Here is my current take, I’m trying to reason on how the DLSS 3.0 frame rate upscaling could work in VR, and what kind of latency you would be getting and why this would be very challenging to “make it right”.
DISCLAIMER: I have no insider knowledge of DLSS 3.0, there is no technical documentation available AFAIK, except for the FRUC article I posted above. Nothing I’m writing here is backed by technical data from Nvidia. Everything I write down here is based on a quick analysis after drawing these few diagrams.
First, we start by looking at latency in the most ideal case: app can render at full frame rate (ie: hit the rate of the displays). No frame rate upscaling of any sort is done.
We hit the minimal latency here. At V-sync, we get a predicted display time, from which we can ask the tracking prediction algorithm to give us a camera pose to use for rendering. We have an opportunity just before display to perform spatial reprojection to correct (as much as we can, see my other post about reprojection) the image using the latest tracking infornation that we have.
Note that the timeline for this “Reproj” and actual display time isn’t at scale: scan-out (the beginning of the display on the actual panel) may happen more than 1 frame later, due to transmission latency.
In this example, I give typical WMR end-to-end latency (40ms), which I read is also the range with other headsets. Everything is awesome…

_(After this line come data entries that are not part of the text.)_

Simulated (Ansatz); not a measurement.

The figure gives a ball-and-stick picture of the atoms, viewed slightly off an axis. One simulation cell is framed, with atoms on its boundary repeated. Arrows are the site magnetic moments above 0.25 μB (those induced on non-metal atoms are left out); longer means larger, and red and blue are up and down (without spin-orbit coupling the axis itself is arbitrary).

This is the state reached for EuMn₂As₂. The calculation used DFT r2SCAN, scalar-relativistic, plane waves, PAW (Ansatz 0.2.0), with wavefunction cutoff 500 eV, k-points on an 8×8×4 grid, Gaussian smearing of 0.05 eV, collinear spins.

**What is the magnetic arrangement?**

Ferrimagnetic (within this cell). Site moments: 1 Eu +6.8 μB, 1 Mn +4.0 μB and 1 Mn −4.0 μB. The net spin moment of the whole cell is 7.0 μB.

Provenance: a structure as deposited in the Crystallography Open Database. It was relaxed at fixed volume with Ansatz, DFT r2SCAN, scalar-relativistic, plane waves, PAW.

Now we look at a more realistic case: app cannot render at full frame rate. We assume here the app renders at an exact half rate, and that half rate is perfectly in phase with the display’s refresh rate meaning we start rendering a frame exactly at V-sync):
We get the same predicted display time as before, because the platform optimistically assumes that we will hit the full frame rate. But when we don’t (see that “missed latching”, we did not finish rendering the frame on time), we increase our end-to-end latency by 1 frame, In other words, the predicted camera pose that we will use for rendering will be 1 frame “older” that we wish. Whatever additional headset motion happens in that period of time will increase the tracking error. We still do spatial reprojection close to when the image is about to be displayed, but that reprojection might have to correct that 1 more full frame of error, which reduces the smoothness (because spatial reprojection can only do so much, and it’s not very good at correcting depth perspective). But from a latency perspective, 50ms is still acceptable.
Let’s take a look now at your typical motion reprojection. Again, you can read more about it in my other post:
The “forward reprojection” technique means you always start from the most recent image that you have, and you create a new frame from there by propagating motion (moving pixels in the direction you guess they are moving). This scenario does not increase latency. The most recent frame from the app is displayed as soon as possible. A new frame is generated next, and since it is starting from the most recent frame, the end-to-end latency after propagation remains the same. We continue to use late-stage spatial reprojection to further cancel prediction error. From a latency perspective, the situation is identical to the one described previously. The combo motion reprojection + spatial reprojection gives you a smoother experience than spatial reprojection alone (here again see my other post). But it may cost quality (motion reprojection artifacts).
Finally, we look at what “backward frame generation” could mean. This is what DLSS 3.0 seems to be doing, but given the lack of technical documentation out there, this remains a guess.
Because backward frame interpolation needs to have the 2 most recent frames in order to generate a frame to go in-between them, it means we must wait until both frames are fully rendered before beginning the interpolation process. We submit the oldest frame for display in parallel to the interpolation happening. That frame, in the case of the app running at half frame rate, now has 2 extra frames of latency in terms of camera/tracking prediction, on top of the 1 frame latency penalty from the missed latching (see earlier diagram). This takes us to quite a higher latency (eg: from 51.1ms to 73.3ms). We are now beyond the threshold of what is acceptable.. We still rely on the spatial reprojection to attempt to correct the camera pose at the last moment, however due to the extra wait for the 2nd app frame, that late-stage reprojection now needs to correct an error potentially 3x times higher than before (and will do a much less good job than before…). Actually, due to the extra frames being inserted in-between the 1st and 2nd app frames, the 2nd app frame now has a time-to-late-stage-reprojection even higher, in the case above, it is 4 full frames. At 90 Hz that is 44.4ms of possible error. Any acceleration, deceleration, sudden motion in that time period will cause noticeable lag.
So yeah great you are getting higher frame rate. You can see your FPS counter show those crazy numbers (like 90), but your latency doubled. This is assuming you can hit 45 FPS before even enabling DLSS at all. If you can only hit 30 FPS, then take all those numbers and add 2 more frames of latency (eg: from 62.2ms to 95.5ms) and 4 more frames to the reprojection error (88.8ms of prediction error to correct for). This means that every time the game render an image, it does it nearly 1/10th second ahead of the image actually being displayed, without any way to predict with certainty the actual headset position at the time of display.